Mightn't this be a better world if, for example, performers like Beyonce Knowles thought twice before appearing on stage in "a too-tight, too-short miniskirt" — especially on such an occasion as a benefit concert like Live 8?

Aren't things just way, way too sexed up, these days?

Can we have too much liberty?


oldstyleliberal asks these questions in the context of the surprise retirement announcement by Supreme Court Justice Sandra Day O'Connor. Implicit in her seat being refilled on the nation's highest court come next October is very likely an end to legalized abortion, sometime in the next few years.

President Bush is expected to nominate a jurist that, unline Justice O'Connor, will vote to overturn the Roe, Casey, and other decisions that presently make state laws banning abortions unconstitutional.

If said jurist can obtain Senate approval — a big if — he or she will very likely turn the typical "O'Connor court" 5-4 majority which favors letting Roe stand into a 5-4 anti-Roe bloc.

oldstyleliberal personally thinks abortion ought to be legal: a matter of individual conscience. Yet, oddly enough, he feels this country would be better off going back to having abortion be illegal.

His feeling is that, on matters of concern in today's so-called "culture wars," this country veered way left during the period from, say, 1965 to 1980. The Roe v. Wade decision legalizing abortion for the first time was handed down in 1973, right in the middle of this period.

Ever since then, the cultural and religious right has been quite successfully raising hell.

Ever since then, our politics have become ever more polarized, making it harder and harder for our leaders to make needed compromises for the advancement of the public good.

Ever since then, our popular culture has gotten, more and more, all about me-me-me-me-me.

And ever since then, our sense of sexual modesty and marital discretion has flown right out the window.

Can we have too much liberty?


Stripped of legal and constiutional jargon, the basic sense of the Roe decision was that no one can tell a citizen of the United States what to do with her fetus. Her freedom is unlimited when it comes to deciding whether or not to carry her pregnancy to term. Her decision is a private one which she makes alone, with at most her doctor's help.

The corollary seems to be, in terms of how people have actually reacted to this legalization of discretionary abortion, that if it's OK to abort, then there must be absolutely no valid societal strictures which remain in place to rein in our personal, marital, social, and sexual behavior.

All so-called "Victorian" bets are off. If Anna Nicole Smith wants to show us her pasties and Beyonce Knowles wants billions around the world to see her panties, the expected, self-absorbed reaction is that of Zykia Moore, "a wishbone-thin, 16-year-old junior at University City High School in Philadelphia," who told music critic Ollison of one of her main reasons for attending Live 8: "I want to get into a video because I can dance. Can you get me into a video?"

That, and it was "a nice day." Plus, "I'm trying to see Destiny's Child, Maroon 5, Jay-Z, and Will Smith."

Anything about the suffering in Africa? Not a word.

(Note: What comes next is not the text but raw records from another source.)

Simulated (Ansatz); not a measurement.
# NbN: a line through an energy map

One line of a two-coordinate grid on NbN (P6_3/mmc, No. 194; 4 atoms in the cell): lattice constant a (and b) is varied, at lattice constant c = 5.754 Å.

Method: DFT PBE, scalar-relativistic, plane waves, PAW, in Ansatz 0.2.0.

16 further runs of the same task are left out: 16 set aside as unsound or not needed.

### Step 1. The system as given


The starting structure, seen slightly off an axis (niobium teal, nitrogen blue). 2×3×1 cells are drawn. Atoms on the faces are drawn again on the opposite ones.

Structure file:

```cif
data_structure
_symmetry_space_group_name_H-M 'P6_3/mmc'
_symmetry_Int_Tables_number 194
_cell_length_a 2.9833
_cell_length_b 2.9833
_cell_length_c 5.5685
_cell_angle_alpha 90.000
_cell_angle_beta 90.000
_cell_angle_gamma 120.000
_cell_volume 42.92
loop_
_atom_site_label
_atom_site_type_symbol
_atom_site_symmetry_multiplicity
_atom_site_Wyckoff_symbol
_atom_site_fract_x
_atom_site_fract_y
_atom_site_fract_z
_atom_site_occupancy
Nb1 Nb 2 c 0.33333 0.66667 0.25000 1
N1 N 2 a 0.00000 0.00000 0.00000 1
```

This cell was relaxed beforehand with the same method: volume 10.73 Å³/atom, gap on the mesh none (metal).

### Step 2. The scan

Roe came at a time when the Zykias of the '60's had turned the corner into young adulthood, after some pretty darn idealistic teenage years. Though we couldn't actually stop the war in Vietnam, we did see some of the kinder, gentler thrusts of our '60's zeitgeist reflected in cultural and political ways. The Democratic Party in particular adopted reforms that were supposed to make it more ... uh, democratic. More broad-based. More responsive to "the people."

Actually, for better or for worse, what Democrats grew more responsive to were left-leaning, reformist, special interest groups ... such as feminists. The "women's liberation movement" couldn't get the Equal Rights Amendment ratified, back in the '70's, but it could rejoice nonetheless in the Roe decision.

Surprisingly it was, for the American left, not the millennium many had hoped for. For one thing, the right began fighting back ... hard. For another, a lot of leftists, saying they'd been "mugged" by the "reality" of the civil unrest and moral slide of the period, moved over to the right and became neo-conservatives. Plus, the paleo- and neo-conservatives proved to be much better organized than, say, the feminist organizations pushing for the ERA. The forces of the right rallied support from rank-and-file America by means of (in those pre-Internet days) sophisticated direct-mail campaigns. Before you could say Ronald Wilson Reagan, they had put one of their candidates in the Oval Office.

Reagan appointed Ms. O'Connor, the first woman ever to serve as a Supreme Court justice, who went on to craft one of the most significant and praiseworthy tenures ever recorded on the nation's High Court ... but who wouldn't help overturn Roe. Meanwhile, the culture grew ever less kind and ever less gentle. The radical-liberal dream of the '60's generation for peace, love, and human brotherhood and sisterhood died amid ever greater self-obsession, or greed, or narcissism ... whatever you'd like to call it. And, in terms of how libertine and depraved our sexual/moral conduct could get, the beat would go on and on and on and on.

Is there a connection here?

Is it possible that the social conservatives are right: you can't get to love, peace, and human brotherhood on a ticket of radical, absolutely unfettered personal and sexual freedom?

Can we have too much liberty?


oldstyleliberal has come around to the belief that, today, right now, we in fact do have too much freedom.

Each of us has become too convinced that "it's all about me." We've stopped believing that "no man is an island," that (in the words of an idealistic song from back in the day) "he ain't heavy, he's my brother."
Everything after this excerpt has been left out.